Surprisingly, the first of Nevada's great casinos was not in Vegas at all but in its northern counterpart, Reno, the "biggest little city in the world." This casino was Harolds Club.

The year was 1937. Gambling was still a product of the Wild West. Casinos were dark, honky-tonk places, their floors covered with sawdust and misses at the spittoon. Fistfights were not uncommon and gunfights were not unknown. The clientele was unsavory and all of it was male, not exactly a spot with much out-of-town draw, and certainly no place for the ladies. Raymond Smith, founder and one might say "inventor" of Harolds Club, changed all this. Within the first year of his management he successfully face-lifted his establishment into the twentieth century, modernizing its facilities, lighting up its façade at night, installing plate-glass windows out front so that people could look in and see that this casino at least was not the devil's den. Mr. Smith, an ex-carnival barker and a man with a taste for the shocking, then raised more eyebrows by not only allowing women into his gaming emporium, but inviting them, and, at the same time, hiring them as dealers, a deed equally impious in this macho community.

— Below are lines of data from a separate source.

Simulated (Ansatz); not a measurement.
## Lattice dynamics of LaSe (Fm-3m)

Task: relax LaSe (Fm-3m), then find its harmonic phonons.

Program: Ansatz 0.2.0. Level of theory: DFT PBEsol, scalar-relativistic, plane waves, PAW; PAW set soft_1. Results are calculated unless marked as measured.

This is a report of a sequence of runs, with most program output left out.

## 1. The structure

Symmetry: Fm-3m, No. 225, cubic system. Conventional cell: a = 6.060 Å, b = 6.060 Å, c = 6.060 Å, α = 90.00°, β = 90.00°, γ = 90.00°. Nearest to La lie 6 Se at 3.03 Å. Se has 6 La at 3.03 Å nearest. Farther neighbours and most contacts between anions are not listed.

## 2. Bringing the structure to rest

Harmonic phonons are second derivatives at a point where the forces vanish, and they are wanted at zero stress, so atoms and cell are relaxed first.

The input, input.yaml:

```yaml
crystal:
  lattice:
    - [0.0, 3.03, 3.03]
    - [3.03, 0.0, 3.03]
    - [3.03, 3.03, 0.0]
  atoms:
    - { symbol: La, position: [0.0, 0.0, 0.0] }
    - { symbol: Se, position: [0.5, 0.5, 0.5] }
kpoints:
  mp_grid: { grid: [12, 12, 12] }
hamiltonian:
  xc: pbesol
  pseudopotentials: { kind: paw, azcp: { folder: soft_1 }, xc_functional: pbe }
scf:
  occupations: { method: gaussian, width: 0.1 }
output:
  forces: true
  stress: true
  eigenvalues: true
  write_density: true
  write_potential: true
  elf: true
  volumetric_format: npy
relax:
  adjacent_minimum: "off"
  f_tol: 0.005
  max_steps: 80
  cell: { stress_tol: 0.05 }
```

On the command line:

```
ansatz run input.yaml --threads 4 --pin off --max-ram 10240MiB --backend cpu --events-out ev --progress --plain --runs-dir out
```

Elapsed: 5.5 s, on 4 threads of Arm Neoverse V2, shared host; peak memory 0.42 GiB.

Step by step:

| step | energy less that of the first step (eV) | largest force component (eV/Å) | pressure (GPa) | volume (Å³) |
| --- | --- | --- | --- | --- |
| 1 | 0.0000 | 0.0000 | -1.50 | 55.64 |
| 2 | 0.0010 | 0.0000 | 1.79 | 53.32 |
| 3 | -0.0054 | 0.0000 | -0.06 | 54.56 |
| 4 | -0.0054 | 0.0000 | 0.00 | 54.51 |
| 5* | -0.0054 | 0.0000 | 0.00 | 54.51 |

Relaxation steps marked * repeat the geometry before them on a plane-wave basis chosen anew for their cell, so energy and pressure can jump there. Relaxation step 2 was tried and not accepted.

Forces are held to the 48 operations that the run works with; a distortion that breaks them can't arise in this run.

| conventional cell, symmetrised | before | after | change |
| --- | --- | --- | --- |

This was just the start. Advertising was Mr. Smith's forte. He started by running a roulette game with a mouse as the ball and numbered mouse-holes for the wheel. Next came fireworks displays, float parades through the center of town, bonanza releases of helium balloons, tattooed with club's insignia. More than twenty million club matches were printed. Seven hundred and fifty one-armed bandits were installed, more than one-fifteenth of all the slot machines in Nevada. The dimensions of the casino itself were expanded, with a Wild West museum built to house Smith's collection of western memorabilia, and five saloons constructed nearby, one of them boasting a giant bourbon waterfall that flowed day and night behind the bar.

Of all the stunts ever launched by the industrious Mr. Smith, however, his "piece de resistance" was the coast-to-coast billboard blitz. Why confine one's reputation to local gentry, the wily promoter asked. Why not implant our moniker in the minds of every living American, the Connecticut Yankee and the Southern Belle, as well as the western dude? After all, four out of five of the five thousand people a day who visit Harolds Club are out-of-towners. Why not take advantage of this fact? By the time World War II had come and gone there was a chain of more than four thousand signs stretching from Miami to Fairbanks, each depicting a covered wagon full of grotesquely drawn pioneers, one of whom calls out to the spectator that for him it is "Harolds Club or Bust." To this day, several teams of construction engineers are kept busy across the country erecting these incredible contributions to Pop culture. And what's more, they work. Since 1946 Harolds Club has been the most successful and the most highly patronized casino in the world.